Optimizing energy expenditure over a race course in cycling

[martonhorvath]

Homework Statement

I created an algorithm for calculating the time gain resulting from "extra" power output over headwind or tailwind sections to model different pacing strategies in cycling and cross-country skiing. A course is modelled as an uphill and downhill consisting of the same distance with the same incline ($\alpha$).

As a next step, I want to assume a "pool" of W as a capacity for the given course (same distance against headwind and tailwind(s)) and calculate the optimal distribution of work and power output over the section for maximising average speed over the course (2s).

Relevant Equations

$W_{total} = W_{1} + W{2} = W_{total}×k + W_{total}*(1-k)$, an optimal $k$ is needed to be found for maximal average speed over the course (headwind and tailwind together).

$$W = W_{gravity} + W_{friction} + W_{air}$$

Dividing by s:

$$F_{total} = mg(sin(\alpha)+\mu cos(\alpha))+0.5×C_{d}A\rho×(v+v_{wind}×sin(\beta))^2$$

Then expressing v for both sections separately:

headwind:

$$0.5×C_{d}A\rho×v^2+v_{wind}×sin(\beta)×C_{d}A\rho×v+mg(sin(\alpha)+\mu cos(\alpha))+0.5×C_{d}A\rho×(v_{wind}×sin(\beta))^2-F_{1}=0$$

tailwind:

$$0.5×C_{d}A\rho×v^2-v_{wind}×sin(\beta)×C_{d}A\rho×v+mg(sin(\alpha)+\mu cos(\alpha))+0.5×C_{d}A\rho×(v_{wind}×sin(\beta))^2-F_{2}=0$$

where $F_{1}=F_{total}×k$ and $F_{2}=F_{total}×(1-k)$

Then I used the quadratic formula but got clearly wrong results for $v$. If $v$ would be correct then I would continue with calculating the times spent in each section, then average speed.

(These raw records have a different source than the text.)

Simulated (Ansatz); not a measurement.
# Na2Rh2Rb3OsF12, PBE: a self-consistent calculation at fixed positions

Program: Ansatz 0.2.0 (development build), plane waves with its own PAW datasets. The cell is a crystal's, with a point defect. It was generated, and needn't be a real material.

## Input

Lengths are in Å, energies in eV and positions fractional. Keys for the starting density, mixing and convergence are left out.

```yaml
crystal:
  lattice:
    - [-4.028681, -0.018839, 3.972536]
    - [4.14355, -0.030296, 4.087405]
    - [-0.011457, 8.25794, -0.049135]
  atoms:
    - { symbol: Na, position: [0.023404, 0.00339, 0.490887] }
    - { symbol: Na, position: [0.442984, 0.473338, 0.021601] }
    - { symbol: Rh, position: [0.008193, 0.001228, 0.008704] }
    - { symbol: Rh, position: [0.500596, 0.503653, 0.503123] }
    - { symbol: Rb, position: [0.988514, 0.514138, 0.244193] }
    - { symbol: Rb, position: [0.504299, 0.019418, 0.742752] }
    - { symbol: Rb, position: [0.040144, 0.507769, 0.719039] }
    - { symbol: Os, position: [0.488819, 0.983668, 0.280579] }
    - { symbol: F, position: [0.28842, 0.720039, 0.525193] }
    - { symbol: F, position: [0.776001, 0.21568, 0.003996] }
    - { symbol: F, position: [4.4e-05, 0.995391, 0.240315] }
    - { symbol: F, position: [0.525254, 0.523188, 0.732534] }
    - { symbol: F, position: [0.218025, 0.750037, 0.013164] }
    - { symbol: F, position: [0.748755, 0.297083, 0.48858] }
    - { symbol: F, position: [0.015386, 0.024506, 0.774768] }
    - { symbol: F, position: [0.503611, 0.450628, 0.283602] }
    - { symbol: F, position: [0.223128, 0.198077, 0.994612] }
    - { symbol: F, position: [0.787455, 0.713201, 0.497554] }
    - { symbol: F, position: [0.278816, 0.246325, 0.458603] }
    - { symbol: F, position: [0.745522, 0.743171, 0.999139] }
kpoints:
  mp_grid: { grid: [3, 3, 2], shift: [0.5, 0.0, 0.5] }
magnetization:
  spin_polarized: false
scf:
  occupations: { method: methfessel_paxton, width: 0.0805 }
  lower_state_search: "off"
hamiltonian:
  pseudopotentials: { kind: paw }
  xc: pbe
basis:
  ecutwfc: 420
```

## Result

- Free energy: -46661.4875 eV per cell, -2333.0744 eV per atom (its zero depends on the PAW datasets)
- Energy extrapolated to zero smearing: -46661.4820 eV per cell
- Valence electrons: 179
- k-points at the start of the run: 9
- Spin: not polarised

I would like to ask for some help because I don't know where I mistake.

 

[haruspex]

I assume beta is the wind angle. You have written the expression for the total drag force, but you only want the component opposing v.
What is this $mg\mu\cos(\alpha)$ term? Friction doesn't act against the cyclist unless braking. It is static friction that allows the cyclist to progress. There is rolling resistance. Is that what it represents?
In expanding the $(v+v_{wind})^2$ term you forgot to double the $vv_{wind}$ term.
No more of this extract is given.